SAN JOSE – There are games where the Sharks’ lack of offensive firepower isn’t an issue. Recent 2-1 wins over two of the best teams in the league, Chicago and Montreal, were impressive in that San Jose kept a pair of the league’s better offenses from getting more than a single score.

In other instances, though, that necessary goal from the team’s depth just hasn’t come. Wednesday’s 4-2 loss to Ottawa was one example. The Sharks got goals from Logan Couture and Brent Burns – no surprise there – while Joe Pavelski was all around the net, generating more scoring chances than any single player on the ice.

Again, though, the depth forwards and defensemen other than Burns never found the scoresheet. 

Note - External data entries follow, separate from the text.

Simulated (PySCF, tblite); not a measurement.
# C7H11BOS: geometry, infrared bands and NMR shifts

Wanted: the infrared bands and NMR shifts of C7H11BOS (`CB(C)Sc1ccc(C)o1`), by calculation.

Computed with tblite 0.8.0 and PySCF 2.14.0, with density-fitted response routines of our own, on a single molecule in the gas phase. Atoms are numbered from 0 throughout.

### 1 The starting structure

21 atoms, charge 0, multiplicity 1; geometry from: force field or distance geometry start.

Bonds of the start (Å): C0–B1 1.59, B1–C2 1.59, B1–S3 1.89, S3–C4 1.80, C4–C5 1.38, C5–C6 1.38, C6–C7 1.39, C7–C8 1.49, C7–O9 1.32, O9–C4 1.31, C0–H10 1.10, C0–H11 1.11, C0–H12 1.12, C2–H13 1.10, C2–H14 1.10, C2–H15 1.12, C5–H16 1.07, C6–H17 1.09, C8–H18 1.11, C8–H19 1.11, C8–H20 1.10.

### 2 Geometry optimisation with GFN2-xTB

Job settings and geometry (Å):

And it’s becoming a real issue.

In fact, in the Sharks’ last 11 games in which they’ve gotten 25 goals total, 60 percent of them have come from just those three aforementioned players – Couture (7g), Burns (5g) and Pavelski (3g).

Also over that span, in which San Jose has gone 6-4-1, they’ve gotten no goals from Joe Thornton, Joonas Donskoi, Mikkel Boedker, Micheal Haley or Melker Karlsson; one goal apiece from Joel Ward and Tommy Wingels; and just one goal by a defenseman other than Burns (Dylan DeMelo). Of the 12 forwards that dressed against the Senators, eight of them had two or fewer goals.

The Sharks sit at 23rd in the NHL at 2.38 goals-per game. Sure, it’s just fine winning games by 2-1 final scores. But at some point, other guys are going to have to start putting the puck in the net if this team is truly going to contend for the Stanley Cup.

Couture – who himself got off to a slow start offensively – believes it’s going to come soon.

“Everyone wants to score,” Couture said after the Senators game. “It’s not about trying, it’s just the way that things are going right now. Pucks just aren’t going in for some guys, and, hey, I went through the same thing for awhile there where I wasn’t finding the back of the net. 

“That’s the way that goal-scoring works in the NHL, is you go through streaks where you’re hot and when you’re cold. Some guys are going to get hot soon. It’s going to happen.”

For his part, coach Pete DeBoer also believes the offense will pick up shortly. In the Senators game, the coaching staff internally tracked the scoring chances as 22 for the Sharks and just eight for Ottawa.

When that happens, “you should win, and you should score more than two goals,” DeBoer said.

Without getting into specifics, DeBoer pointed to the “analytics of where we are in the league” as a reason not to panic. Perhaps he’s aware that the Sharks are sixth in the league in shot-attempt percentage (52.25), and first in the NHL in shot-attempt percentage in close games (55.67).

Still, those numbers don’t mean anything when the puck isn’t going in. So what’s missing?

“I just think finish. I think we’re doing a lot of things right,” DeBoer said.

“Obviously I’d love to see us score some more goals five-on-five, but we’re getting some chances,” Ward said. “I would think if we weren’t or if we were getting shelled then it would definitely be something to be concerned about. … We’ve had some good looks and some really quality chances. Things just haven’t fallen in five-on-five, but I think that will come around.”